When Friends and Family Become Artistic Adversaries

Judging your early artistic efforts is artist abuse. This happens in any number of ways: beginning work is measured against the masterworks of other artists; beginning work is exposed to premature criticism, shown to overly critical friends.

Cameron, Julia. “The artist’s way: A course in discovering and recovering your creative self.” London: Pan Macmillan (1995).

There’s nothing like the feeling of working with a nascent voice, helping it to find new abilities and new ways of making sound. Giving the voice more volume, more range, more openness of expression. How many students have I personally worked with that come in with repressed throats, barely able to open their mouths or make even moderately loud sound?
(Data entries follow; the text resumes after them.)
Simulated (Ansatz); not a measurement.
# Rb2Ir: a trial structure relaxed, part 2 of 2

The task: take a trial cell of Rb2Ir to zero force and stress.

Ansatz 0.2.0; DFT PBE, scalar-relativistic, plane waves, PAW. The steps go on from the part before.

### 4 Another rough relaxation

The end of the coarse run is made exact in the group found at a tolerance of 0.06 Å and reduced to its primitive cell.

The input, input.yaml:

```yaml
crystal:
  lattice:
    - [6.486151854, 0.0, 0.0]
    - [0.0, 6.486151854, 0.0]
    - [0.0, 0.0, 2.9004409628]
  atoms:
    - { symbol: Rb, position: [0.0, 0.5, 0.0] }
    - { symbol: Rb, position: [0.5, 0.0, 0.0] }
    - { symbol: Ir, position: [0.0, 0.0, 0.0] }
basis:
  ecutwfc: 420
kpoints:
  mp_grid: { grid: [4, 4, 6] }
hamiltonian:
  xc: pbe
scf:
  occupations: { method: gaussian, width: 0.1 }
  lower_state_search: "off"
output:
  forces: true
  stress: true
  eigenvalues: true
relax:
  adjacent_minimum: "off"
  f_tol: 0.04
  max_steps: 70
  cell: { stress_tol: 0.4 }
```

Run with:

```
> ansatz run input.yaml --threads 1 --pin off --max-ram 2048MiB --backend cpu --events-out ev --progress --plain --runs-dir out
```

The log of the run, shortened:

Then these little vocal embryos go off to demonstrate these new sounds for friends or family. Maybe it’s a demonstration of an emerging head voice, or perhaps the greater power of an open chest sound…

All it takes is ONE person – ONE person – to make a comment or criticize the vocalism to send the poor fledgling singer back into the nest and destroy all their enthusiasm and self esteem. This psychological repair can take MONTHS – MONTHS? – sometimes YEARS to recover and rehabilitate. Sometimes it never happens, and the singer gives up – believing friends and family that they have NO talent for singing. That little bird never sings again.

People think I’m crazy, but this is precisely why I don’t think it’s psychologically healthy for many new singers to sing publicly before they can withstand this kind of criticism, especially if it’s from friends and family. It is so disconcerting and aggravating to pick up the pieces of a singer’s already fragile ego in the studio. In the Old Italian school, the singers never sang publicly on the stage until their training was complete!

The human larynx is the first site of repression on the human body.

Think about that for a while.

It is the first body part that we are told to control. We must BE QUIET as children. My own family told me “CHILDREN SHOULD BE SEEN BUT NOT HEARD,””HUSH UP IN THERE!,””QUIET DOWN,” or my favorite (just kidding): “SHUT UP!” Many NEVER use their voices again because someone else in the family doesn’t like loud noise.

Studies by Kenneth Phillips in his book Teaching Children To Sing have shown that boys with awkward pubertal voices do NOT sing into adulthood if they are criticized or ostracized in singing groups. That is a loss of men’s voices on a scale that should make us all sad.

Beverly Sills once said that the reason her speaking voice was so low was because her parents told her to ‘lower her voice.’ Rather than get quieter, she simply dropped the pitch. A search of Sills on YouTube verifies this lower-pitched speaking voice, despite the fact that she was a high coloratura soprano.

Edward Foreman had this to say about development of the young voice:

The emotional life of the child causes a physical mechanical approach to the voice
which results in an actual shaping of the vocal organs. From the earliest years, before the child can make rational choices, fear and imitation cause the child to use muscular repression to shape the voice into an acceptable means of communication. This prerational use of the voice causes the vocal organs to adopt specific coordinations which are interferences and inhibitions to the free and natural use of the voice. The child will continue to control and limit the voice by this basic shape—which is a reflection of the personality of the child—until it’s changed by Transformative Voice.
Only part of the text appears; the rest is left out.